This might require one or more disk I/O operations, which can be performed
by calling a common disk I/O routine. When output is ready, or during
a communication when the next input is required, the processing routine
requests VTAM I/O, causing
control to pass to an appropriate VTAM I/O
routine.
- 7
- The disk I/O routine requests a disk I/O operation asynchronously
and uses the wait routine to wait for completion. This allows processing
for other sessions to continue while a disk I/O operation for one
session is under way.
- 8
- Although not shown, a processing routine can return control to
the next sequential instruction in the mainline program from which
it was called; a branch can then be made to a common I/O routine,
which in turn branches to a 3600 or a 3270 input or output routine.
A special routine might be required to edit 3270 input and format
3270 output.
If the LU has the 3600 session parameter, an input
or an output operation is requested as appropriate. The operation
is specified as asynchronous; completion is determined when the ECB
related to the session is posted. Before issuing the request, the
address to which the wait routine should branch (the return address
is the processing routine) is placed in the ECB-related session control
block.
If additional input is requested, the input, when it
arrives, is not used to satisfy the outstanding RECEIVE OPTCD=ANY
request in RPL1 because the session is now in CS mode.
If
output is requested, the data can be sent in a chain of requests;
this is useful with output that is passed from the 3601 application
program to a 3610 printer. The 3601 application program can store
all requests of the chain in a buffer until the entire chain is received
(or print each request as it arrives). The VTAM application program would ensure arrival
of the entire chain by receiving a single positive response sent by
the 3601 application program when the last request of the chain is
received. This notifies the VTAM application
program that the data transfer was successful.
If the output
completes a transaction, the session is reset to continue-any (CA)
mode so that input that begins the next transaction satisfies the
RECEIVE OPTCD=ANY request that is issued in RPL1.
Details
about the 3600 I/O routine are provided in Figure 1 and in accompanying notes.
- 9
- If the LU has the 3270 session parameter, different I/O routines
are required. The size of I/O areas required can be different and
the range of input that arrive can be wider. An additional requirement
is the use of brackets for controlling the overlap of input and output
with 3270. Details about the 3270 I/O routines are provided in Figure 1 and in accompanying
notes.
- 10
- The RESP exit routine is scheduled and entered when a response
arrives from an LU. A response is received by VTAM because the VTAM application
program requested it in the RESPOND operand of the SEND macroinstruction.

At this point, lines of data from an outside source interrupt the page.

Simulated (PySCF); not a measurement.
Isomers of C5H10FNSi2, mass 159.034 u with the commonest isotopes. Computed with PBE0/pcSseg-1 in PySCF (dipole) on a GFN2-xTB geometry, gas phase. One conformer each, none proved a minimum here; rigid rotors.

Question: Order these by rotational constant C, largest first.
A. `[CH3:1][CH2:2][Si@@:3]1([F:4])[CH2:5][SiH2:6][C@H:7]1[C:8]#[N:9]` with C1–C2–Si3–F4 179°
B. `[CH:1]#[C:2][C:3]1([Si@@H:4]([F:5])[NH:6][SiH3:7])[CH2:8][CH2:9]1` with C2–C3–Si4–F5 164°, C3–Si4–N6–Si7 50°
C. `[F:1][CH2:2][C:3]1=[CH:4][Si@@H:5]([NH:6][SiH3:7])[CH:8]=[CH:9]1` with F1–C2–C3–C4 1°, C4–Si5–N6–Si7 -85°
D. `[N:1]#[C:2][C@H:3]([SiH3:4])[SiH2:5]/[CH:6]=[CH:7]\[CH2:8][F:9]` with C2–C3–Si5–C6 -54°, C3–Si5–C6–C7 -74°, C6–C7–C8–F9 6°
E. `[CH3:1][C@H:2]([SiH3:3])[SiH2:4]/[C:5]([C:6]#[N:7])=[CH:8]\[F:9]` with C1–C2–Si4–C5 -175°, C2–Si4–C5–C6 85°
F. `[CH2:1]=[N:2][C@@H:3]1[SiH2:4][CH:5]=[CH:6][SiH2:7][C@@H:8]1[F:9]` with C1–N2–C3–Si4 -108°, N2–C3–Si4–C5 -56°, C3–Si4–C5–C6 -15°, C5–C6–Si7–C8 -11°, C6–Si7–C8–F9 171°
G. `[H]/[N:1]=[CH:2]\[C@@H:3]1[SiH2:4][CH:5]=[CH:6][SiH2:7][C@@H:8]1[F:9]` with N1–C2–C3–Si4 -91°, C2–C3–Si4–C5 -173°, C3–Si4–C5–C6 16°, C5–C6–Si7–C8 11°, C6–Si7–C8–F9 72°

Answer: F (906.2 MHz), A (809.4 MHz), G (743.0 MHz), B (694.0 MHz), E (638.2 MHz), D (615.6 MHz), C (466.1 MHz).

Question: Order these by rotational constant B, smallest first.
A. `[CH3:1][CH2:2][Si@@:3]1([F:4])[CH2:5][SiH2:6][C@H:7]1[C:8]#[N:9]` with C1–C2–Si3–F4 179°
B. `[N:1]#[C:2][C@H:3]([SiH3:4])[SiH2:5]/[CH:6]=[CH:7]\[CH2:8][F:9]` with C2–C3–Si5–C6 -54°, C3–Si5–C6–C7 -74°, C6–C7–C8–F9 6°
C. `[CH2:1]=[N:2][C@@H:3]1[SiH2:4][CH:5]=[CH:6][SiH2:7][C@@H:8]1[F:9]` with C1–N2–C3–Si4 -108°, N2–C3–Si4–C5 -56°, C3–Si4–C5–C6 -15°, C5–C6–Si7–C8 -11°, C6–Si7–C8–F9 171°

When the response is received, the operation, scheduled only in the
3270 or 3600 output routine, is now completed and the RESP exit routine
can now post the ECB. If the operation was successful, the response
is positive; if an error occurred, a negative response is indicated
in the RPL. The RESP exit routine can set up parameters and branch
to the SYNAD exit routine which analyzes the error and takes corrective
action. The ECB is posted and control is returned to VTAM.
Details of the RESP exit routine are
in Figure 1 and accompanying
notes.
- 11
- In sample program 2, two kinds of expedited-flow data-flow-control
requests can be received from a 3601 LU: a request to stop sending
to the LU at the end of the chain that is currently being sent (a
Quiesce at End of Chain [QEC] request) and a request to reinitiate
sending after previously being requested to stop (a Release Quiesce
[RELQ] request). The use of these requests might be desirable if a
work station operator wants to interrupt a long series of printing
so that the keyboard input can be entered. After handling the operator's
request, the VTAM application
program can resume printing. When either of these requests is received, VTAM schedules sample program 2's
DFASY exit routine.
This exit routine does not apply to 3270 operation.
Details of this routine are shown in Figure 1 and accompanying notes.
- 12
- The TPEND exit routine is scheduled and entered when the VTAM operator enters a HALT command
or when VTAM terminates itself
or is abnormally terminated. In addition to other possible processing,
the TPEND exit routine posts a special close ECB so that, subsequently,
the mainline program's wait routine branches to a CLOSE macroinstruction
in the mainline program.
- 13
- The LERAD, SYNAD, and LOSTERM exit routines handle different categories
of errors or unusual situations. The LERAD or SYNAD exit routine can
be entered as the result of any RPL-based request. The LOSTERM exit
routine is scheduled asynchronously when certain situations occur,
such as the deactivation of an LU by the terminal operator. Like other
parts of the program, the LOSTERM exit routine can branch to the LERAD
or SYNAD exit routine for problem analysis. The LERAD exit routine
primarily handles logic errors; it is most likely for these to occur
during the debugging stages of the program. This exit routine can
gather information, format it, and save it for programmer analysis
after the program ends. The SYNAD exit routine primarily handles physical
errors; it determines what general action should be taken (for example,
retry, end the session with the LU, terminate the program, or send
a request to the VTAM operator)
and either takes the action or passes an action code to the mainline
program where the action is taken. The SYNAD exit routine can also
record information related to situations that it handles for later
problem analysis.
A number of error situations must be perceived
and analyzed as the result of receiving a response from an LU; the
response is analyzed following a SEND POST=RESP, following a RECEIVE
RTYPE=RESP, or after a RESP exit routine is entered. Errors or special
situations that result in negative responses cause the SYNAD exit
routine to be entered when a synchronous macroinstruction or a CHECK
macroinstruction is issued; the SYNAD exit routine can determine the
cause of the negative response by analyzing sense information in the
RPL and then take appropriate action. The program, after determining
that a negative response has been received, can also branch directly
to the SYNAD exit routine.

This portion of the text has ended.